Microfinance: Too Good to Be True

Impact

Last week, news broke that one of India’s most respected microfinance institutions (MFIs) is on the verge of closing up shop. The microfinance industry has now come full circle from the heady days of 2007-2009 when for-profit microfinance (MF) was hailed as “the next big thing.” 

Given that India’s microfinance sector accounts for 7% of the worldwide microfinance loan portfolio, and that the domestic market is the largest in the world with over 100 million households, the sector in India should have been the leader in terms of demonstrating the positive power of private capital. Instead, corruption, mismanagement, government interference, and undisciplined borrowers have left the industry in tatters. The Indian microfinance story should act as a cautionary tale to the world’s over-eager lenders; if it seems too good to be true, it probably is.

Microfinance essentially is unsecured, sub-prime lending. Therefore, given the high-risk nature of the products involved, MF interest rates need to be very high. When MF first expanded in the southern states of India, repayment records of borrowers were fantastic. As low as 1% of loans were turning into non-performing assets (NPAs), yet lenders could generate extraordinarily high yields (spreads of over 20%). 

And herein lay the problem. In the world of debt, extraordinarily high yields do not accompany impeccable repayment records in the long run. Either interest rates fall due to competition, or default rates increase. In India, non-bank financial companies and venture capitalists flocked to the sector with much enthusiasm and little due diligence, only to see it all go pear shaped very quickly.

Detailing how the industry transformed from the utopian fantasy it promised to be into the murky, squalid, political nightmare it has become is complex and to an extent speculative. However, a few key markers can be identified. 

In 2010, SKS Microfinance launched the first Indian MF IPO. A few weeks later its CEO was sacked and the company was beset by allegations of mismanagement and corruption. At the same time, stories began to emerge of borrower suicides and strong-arm debt collection methods. In a bid to protect the borrowers, the government of Andhra Pradesh (a state that accounts for over 25% of India’s MF portfolio) enacted stringent regulations for debt collection and credit-based lending. Over the last year, repayment in Andhra Pradesh has fallen to 10%, an absurdly low number, and the contagion has spread to other states with NPAs increasing to over 3%, nationally. As a result, banks are unwilling to lend to MFIs and equity investors are concerned over the quality of assets the industry can generate. All this has culminated in India’s oldest MFI having a negative net worth due to inadequate credit lines and poor asset quality.

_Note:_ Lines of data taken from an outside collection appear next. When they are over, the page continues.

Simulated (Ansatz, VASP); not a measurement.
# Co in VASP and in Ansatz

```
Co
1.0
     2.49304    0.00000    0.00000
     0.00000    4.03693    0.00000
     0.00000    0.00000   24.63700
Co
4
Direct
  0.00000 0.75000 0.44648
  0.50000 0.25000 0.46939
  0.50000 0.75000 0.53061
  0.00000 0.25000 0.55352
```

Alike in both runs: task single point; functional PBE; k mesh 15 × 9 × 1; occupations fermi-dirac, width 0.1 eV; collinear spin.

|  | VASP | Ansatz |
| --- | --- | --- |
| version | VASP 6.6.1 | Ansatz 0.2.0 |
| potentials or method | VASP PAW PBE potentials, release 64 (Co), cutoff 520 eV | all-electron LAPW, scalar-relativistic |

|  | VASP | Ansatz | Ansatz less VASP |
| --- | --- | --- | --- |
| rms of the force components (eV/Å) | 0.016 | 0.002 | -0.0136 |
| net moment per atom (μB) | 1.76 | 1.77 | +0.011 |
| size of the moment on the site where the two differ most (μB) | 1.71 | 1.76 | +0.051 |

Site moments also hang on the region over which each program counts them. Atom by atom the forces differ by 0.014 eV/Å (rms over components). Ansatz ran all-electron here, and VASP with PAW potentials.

The question that now begs asking is twofold: Where do these events leave the industry in India, and what lessons can other countries with nascent MF industries learn? With regards to the former, the central government has proposed a draft regulation that hopes to pave the way for private capital to return to the sector. This is a mistake. MF borrowers in Andhra Pradesh have proved the game theory argument that if one does not have to repay, one will not, ripping to shreds the notion that economically weaker sections of society will display a technically irrational degree of integrity when it comes to repayment (the very foundation of MF). Preventing lenders from relapsing into harsh but effective debt collection methods will not be easy.

At the same time, initial results have shown the enormous benefits of providing entrepreneurial people with small quantities of capital. This is where the second part of that question becomes relevant. There is undoubtedly a place for microfinance in the developing world, but it is not in the for-profit sector. NGOs and government-partnered programs are the way forward because benevolent yet practical lenders are extremely useful tools with which to fight poverty. In the for-profit scenario, investors and lenders providing the capital to MFIs cannot accept write-downs or credit extensions for philanthropic reasons, but non-profits and, to an extent, public-private-partnerships can. The reach of not-exclusively-for-profit MF (not ‘non-profit’) will certainly not be on the scale of for-profit MF, but it will ensure steady progress without the sort of reputation-damaging turbulence currently being experienced in India.